Add-Backs Are Where Discipline Goes to Get Negotiated

One of the quiet truths in small business valuation is this: Add-backs are often where discipline goes to get negotiated.

Not always. Some add-backs are legitimate. Necessary, even. But this is the area where otherwise serious people can start getting remarkably creative.

A recurring expense becomes “one-time.”
A personal expense becomes “obviously discretionary.”
A weak year becomes “unrepresentative.”
A seller benefit becomes “easy to eliminate.”
A staffing cost becomes “something the buyer can absorb.”

And little by little, the earnings story starts improving.

On paper.

That is the part worth watching. Because the line between normalization and narrative can get thin very quickly.
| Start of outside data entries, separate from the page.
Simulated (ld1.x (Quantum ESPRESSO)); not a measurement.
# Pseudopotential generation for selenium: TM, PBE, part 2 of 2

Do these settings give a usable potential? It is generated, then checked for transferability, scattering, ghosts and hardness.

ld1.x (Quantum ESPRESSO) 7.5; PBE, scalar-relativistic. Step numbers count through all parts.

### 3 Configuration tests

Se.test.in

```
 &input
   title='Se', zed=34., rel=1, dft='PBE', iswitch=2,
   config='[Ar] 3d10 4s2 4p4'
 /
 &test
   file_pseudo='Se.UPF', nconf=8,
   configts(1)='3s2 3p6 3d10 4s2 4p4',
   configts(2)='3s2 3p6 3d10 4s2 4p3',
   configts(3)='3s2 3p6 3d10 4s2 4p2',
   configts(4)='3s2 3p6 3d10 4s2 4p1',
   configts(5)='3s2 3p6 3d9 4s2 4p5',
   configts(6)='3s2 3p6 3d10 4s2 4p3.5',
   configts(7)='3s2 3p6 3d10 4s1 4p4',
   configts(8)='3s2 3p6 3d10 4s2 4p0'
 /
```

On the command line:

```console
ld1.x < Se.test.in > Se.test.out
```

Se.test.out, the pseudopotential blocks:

Every transaction wants cleaner earnings. Every deal wants a stronger number. Every participant prefers the version of cash flow that makes the structure work.

That is exactly why this area requires discipline. The quiet truth is not that add-backs are improper. The quiet truth is that they are often where the pressure to make the deal work first shows up in numerical form.

That is why I pay attention when the original financial statements look one way, but the adjusted story looks dramatically better after a series of assumptions that all happen to lean in the same direction.

Sometimes the adjustments are right. Sometimes they are just hopeful. And hopeful adjustments have a way of aging badly after closing.